Data Explorer - Histogram Analysis

Teradata Warehouse Miner User Guide - Volume 1Introduction and Profiling

brand
Software
prodname
Teradata Warehouse Miner
vrm_release
5.4.4
category
User Guide
featnum
B035-2300-077K

If requested, a Histogram analysis is performed on every numeric and date column for which a Frequency analysis was not performed. The analysis is performed either with a user specified number of equal-width bins (by default 10) between the minimum and maximum values encountered in the data, or with the same number of quantile bins, depending on option settings. There are many similarities in Histogram and Frequency processing. Histogram processing may even be thought of as Frequency processing where the data is first ‘bin-coded’. That is, numeric values are first replaced with the histogram bin or bar that they fall into.

As with a Frequency analysis, a strategy for efficiently calculating histograms or bins must be determined. One strategy is simply to calculate each histogram individually (i.e., one column at a time). The other strategy is to combine columns into an intermediate table of counts and then select individual column histogram data from the intermediate table. This can enhance performance dramatically in cases where there are not too many combinations of bins and where there are enough rows to make the effort worth while. Too many combined bin values can however lead to greatly degraded performance.
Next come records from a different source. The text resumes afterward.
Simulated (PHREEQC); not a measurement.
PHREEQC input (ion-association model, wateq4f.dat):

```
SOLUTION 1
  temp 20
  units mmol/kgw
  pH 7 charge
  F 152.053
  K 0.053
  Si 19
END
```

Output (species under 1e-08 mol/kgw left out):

The same two parameters used to control the calculation strategy in a Frequency analysis are used here as well.
  • The minimum number of rows to use the combining strategy with, by default 25000.
  • The maximum number of possible combined values (in this case, bins) in combined columns, by default 10,000.
It is not necessary to order the columns based on number of values because all columns have the same number of potential bins, by default 10. The number of possible combined values is calculated as the running product of the number of bins in successive columns. As many columns are combined as possible without exceeding the parameter for the maximum number of combined values. Any left over single columns are processed individually.
Data is inserted into a volatile table first to avoid lock contention on the final result table when multiple threads are used. Also, the threshold values underlined above can be set on the expert options tab.

Columns of type DATE are handled by subtracting the date ‘1900-01-01’ from the date and from the minimum and maximum values, so that the calculations are based on the number of days since 1900.